Sunday, November 25, 2018

Great Turnout for the Turkey Trot Hike

The warm, sunny weather brought quite a turnout for today's hike on the Turkey Trot Trail -- 42 people, 2 dogs, no turkeys. We enjoyed a leisurely walk and dodged a few mud puddles from last night's heavy rain. A good time was had by all! Thanks to all who participated.

Sunday, November 18, 2018

Paugussett Reroute at Indian Well: Blowdown Brook to Hickory Hill

"Before" (looking northbound)
A short but annoying stretch of the Paugussett has been bypassed with a reroute at Indian Well. This section was part of a long, straight walk up a moderately steep slope as the trail climbed up "Hickory Hill" (the hill on which Hickory Lane is located). Because of the long hill, there was a lot of erosion, and a gully about a foot deep had formed in the worst section. At the bottom of the gully was a pile of leaves and of course some random cobbles and sticks under the leaves that could turn an ankle. So you had to go really slow and watch your step. It was just steep enough that a group of hikers in light snow couldn't make it up the hill and were forced to turn back.

"After" (looking southbound)
The reroute curves back and forth along the slope, roughly parallel with the old section. Some parts had to be side-hilled. The new section is less steep, and the curves allow water to drain from the tread before getting up too much speed and washing out the trail. Hiking down the hill is a lot more pleasant now!

Sunday, November 11, 2018

Indian Well Reroute at Bridge

Trail reroute due to an advancing giant gully

CFPA Trail Managers Terry & Teresa Gallagher completed a 300-ft reroute of the Paugussett Trail at Indian Well State Park next to the pedestrian bridge near the beach area. The original trail was pretty steep, but a more serious problem was an advancing gully beside the trail that is 15 to 30 feet deep . The gully threatened to undermine the existing route. The old route descended along the stream, while the new route moves away from the stream quickly.

"Before". Lots of barberry
It probably wasn't done before because of all the thorny barberry. A gas-powered brush cutter really helped.

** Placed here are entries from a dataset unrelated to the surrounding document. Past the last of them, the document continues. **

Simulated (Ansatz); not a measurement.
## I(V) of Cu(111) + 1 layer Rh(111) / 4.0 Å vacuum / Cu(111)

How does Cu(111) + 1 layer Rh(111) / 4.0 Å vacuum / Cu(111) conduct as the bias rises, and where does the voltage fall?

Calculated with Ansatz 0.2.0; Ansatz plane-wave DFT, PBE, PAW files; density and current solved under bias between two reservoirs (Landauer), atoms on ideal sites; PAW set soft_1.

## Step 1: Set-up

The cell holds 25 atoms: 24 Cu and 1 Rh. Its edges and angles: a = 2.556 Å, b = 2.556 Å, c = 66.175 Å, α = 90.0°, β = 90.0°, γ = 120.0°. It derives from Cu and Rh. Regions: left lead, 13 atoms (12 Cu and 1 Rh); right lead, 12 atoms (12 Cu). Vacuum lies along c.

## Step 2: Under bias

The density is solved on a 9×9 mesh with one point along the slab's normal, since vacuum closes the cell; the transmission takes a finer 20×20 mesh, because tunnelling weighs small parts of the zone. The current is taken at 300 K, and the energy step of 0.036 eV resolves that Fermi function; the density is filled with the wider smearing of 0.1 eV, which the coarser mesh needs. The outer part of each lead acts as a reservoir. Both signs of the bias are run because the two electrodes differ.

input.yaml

We'll have to stay on top of the resprouting barberry during the 2019 growing season. We were able to dig some of it out, and will probably dig out more.

Saturday, November 10, 2018

Paugussett Work Party Thoreau Drive

Terry Gallagher and crew install the second fence
The Trails Committee and volunteers worked on the Paugussett Trail north of Thoreau Drive where the trail slips through a twenty-foot-wide open space corridor between houses. The trail was shifted earlier this year after we had the property surveyed and discovered part of the trail was on private property.

Mark Vollaro and Jim Taradine work on the first section of fencing
 After the subdivision was constructed, no one really knew exactly where the open space boundaries were located. Trail managers took a guess and neighbors just mowed whatever the developer had cleared. Once the property line was established, we were able to move the trail to the best location based on the topography. This lead to neighbor concerns that hikers might leave the trail, so a fence needed to be installed in two locations.
John Giliotti attack some rock in the treadway
The new trail tread was also uneven, so volunteers worked at hacking out some ledge and leveling things off.  

Mark Vollaro, Jim Taradine, Luis Isaza, and Val Gosset work on the 2nd fence
Two fences were installed, one with two sections and the other with four sections. Hikers should feel more comfortable in knowing the location of boundaries of the public property on which they walk.

The new fence helps delineate the trail
The opposite side of the twenty-foot open space corridor was previously delineated with some new plantings, allowing room for the new shrubs and trees to grow. It's hoped that the corridor will re-vegetate over the next several years, providing a better hiking experience.  

Paugussett Trail Manager Terry Gallagher is happy with how everything turned out

Friday, November 9, 2018

Paugussett Reroute at the Monroe Border

"After" - Reroute at the top of the obsolete stairs
A long set of steep stairs have been rotting near the Monroe border. New steps are a lot of work, and expensive, too. Purchasing, cutting, and hauling new timbers and stakes is a big job, and that's just the beginning. And then the steps have to keep getting replaced every ten years or so.

"Before" - Top of the rotting stairs
This year, a bypass route was dug into the side of the steep hill, made possible in part by a recent land survey. The stairs were replaced by a switchback that takes hikers directly to the bottom of the hill.
New switchback helps replace the stairs
It was a lot of digging in, but not much more work than replacing the stairs, and it's definitely less work in the long run.

Lower leg of the switchback
Even so, it was a lot of muddy work. Lots of rain this season.

Trail had to be dug into the side of the hill during some wet weather
The crossing location for Round Hill Brook was also moved, so instead of continuing downhill along the brook, crossing into Monroe, and then following the brook back up the hill, the trail crosses immediately into Webb Mountain Park. The new crossing location is immediately below the old stairs.

Round Hill Brook and the Shelton-Monroe town line at Webb Mtn Park
The old stream crossing had become very difficult. Maybe it was once easier with stepping stones, but those stones washed out. The new location is much easier to cross, even when the water is a bit high.

Joining the old route at Webb Mtn Park
Once across the stream, it's only a few feet of new trail in Monroe before the old Paugussett route is rejoined.

The old Paugussett Route was converted to blue/red at Webb Mtn. 

The abandoned Paugussett route in Monroe was reblazed to blue/red, since people definitely walk this old road along the brook. It leads to the orange and red trails near the camping area (the red trail leading to Goat Rock overlook). The blue/red blaze signifies a trail connecting the blue and red trails. Previously, a portion of this route was unblazed and a bit confusing.